Ali: Fear Eats the Soul opens with Emmi Kurowski, an elderly widow played by Brigitte Mira, ducking into an immigrant bar, supposedly to get out of the rain, but in reality because she was fascinated by the Arabic music coming from the jukebox. When Barbara, a hard, brassy-looking blond played by Barbara Valentin, suggests to Ali, the title character played by Fassbinder’s real-life boyfriend El Hedi ben Salem, that he ask the old woman to dance, it sets up a plot that keeps us guessing right until the very end. Fassbinder’s ability to make us question our assumptions by contradicting our expectations at every turn is remarkable. Why does Ali go through with it? Why does he offer to walk her back home to her apartment? Does Emmi invite Ali upstairs for a drink because she’s trying to be polite, she’s attracted to him, or both? Why does he accept? When the tall, muscular young man in his thirties puts his hand on the elderly woman’s wrist, and we suddenly realize that they just might sleep together, it’s a bit like stepping on a charged power line. It’s a jolt of electricity that comes out of nowhere and leaves you lying on the sidewalk, profoundly disoriented by a force that had you might have guessed had been there all along, if only you had looked more closely.
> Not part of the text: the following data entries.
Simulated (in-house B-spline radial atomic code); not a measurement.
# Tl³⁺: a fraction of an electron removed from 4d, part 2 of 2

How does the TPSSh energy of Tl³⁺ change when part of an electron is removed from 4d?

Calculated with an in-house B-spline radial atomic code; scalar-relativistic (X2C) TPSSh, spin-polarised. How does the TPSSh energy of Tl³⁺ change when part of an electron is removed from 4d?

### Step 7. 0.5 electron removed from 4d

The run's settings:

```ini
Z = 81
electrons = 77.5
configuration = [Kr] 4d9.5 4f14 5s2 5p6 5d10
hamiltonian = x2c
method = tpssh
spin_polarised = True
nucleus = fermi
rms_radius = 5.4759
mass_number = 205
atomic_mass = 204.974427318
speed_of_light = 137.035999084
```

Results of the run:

Fassbinder also plays with our expectations in a more low key, more sustained way. For the average person, going to the movies usually means spending a few hours looking at characters who on the whole tend to be better looking the than people you meet in real life. This is by no means limited to mainstream Hollywood. For his low-budget À bout de souffle Godard cast the ruggedly handsome Jean-Paul Belmondo and the beautiful, pixie like Jean Seberg. Hal Hartley cast the gorgeous Adrienne Shelley in his films about drab, suburban Long Island. This makes perfect sense. To be able to make a living as an actor, or even to get a part in a major, alternative movie takes a certain charisma, a charisma which, in our culture, is usually associated with good looks. Even a director like Robert Bresson, who never used professional actors, almost always cast people who would turn heads in real life. To look at Ali: Fear Eats the Soul, however, is a bit like looking in the mirror. Except for El Hedi ben Salem, who looks exactly the way you’d expect the object of a white, gay 1970s director’s lust would look like, all of the characters in Ali: Fear Eats the Soul are ordinary, even drab-looking. What’s more, Fassbinder’s Munich is not the great city of Berlin in Wings of Desire, a cosmopolitan metropolis that envelopes its citizens in its own sublime, ethereal glow. It’s a nasty, pinched little corner of a profoundly conservative country with a racist, genocidal, not so distant past.

Emmi Kurowski’s Polish name, therefore, takes on an added significance. Even though she was a member of the Nazi Party – “wasn’t everybody?” she remarks – she still has an affinity for the outsider. Her first husband, who died twenty years before the action of the film takes place, was a Polish slave laborer who decided to stay in Germany after the war. I don’t speak German, but Ali’s thick foreign accent comes across even in the film’s subtitles, where he has the tendency to speak of himself in the third person, not out of arrogance, but out of an inability to properly conjugate German verbs. Why does Ali appeal to Emmi? That’s not particularly difficult to explain. Perhaps he reminds her of her own youth. Perhaps she sees something in his more traditional, immigrant Moroccan culture more appealing than mainstream German culture can offer. Perhaps she just likes his muscles. Unless you’re a racist, it’s easy to see why Emmi is attracted to Ali.

What’s more difficult for us to accept is why Ali would be attracted to Emmi. This isn’t supposed to happen in our culture. Good looking men in their 30s don’t date women in their 60s, and Fassbinder forces us to confront our own assumptions that physical beauty means spiritual beauty. That Ali sees something in Emmi that Barbara, who set up their dance to make fun of the old lady who had wandered into the bar, cannot, raises him as far above his drag surroundings as his good looks do. Yet when their relationship starts to break up after being subjected to the racist disapproval of their marriage by their neighbors and by Emmi’s half Polish children, Fassbinder digs even more deeply. Neither Emmi nor Ali is a saint. Emmi has a, typically German, authoritarian side that drives Ali back into the arms of Barbara, and Ali isn’t blind to the fact that Emmi is three decades his senior. In fact, he’s never quite so physically beautiful in one of the film’s cruelest scenes where he refuses to acknowledge her as his wife in front of his coworkers, who mockingly refer to her as “his grandmother from Morocco.”

It’s only in the last scene of the movie that we really understand the meaning of the title Ali: Fear Eats the Soul. The virulence of the racism we’ve seen dramatized for the past 90 minutes has damaged Ali not only spiritually, but physically. As the film closes, we begin to suspect that Emmi will outlive her much younger husband, and exactly the way Brigitte Mira outlived El Hedi ben Salem, by decades.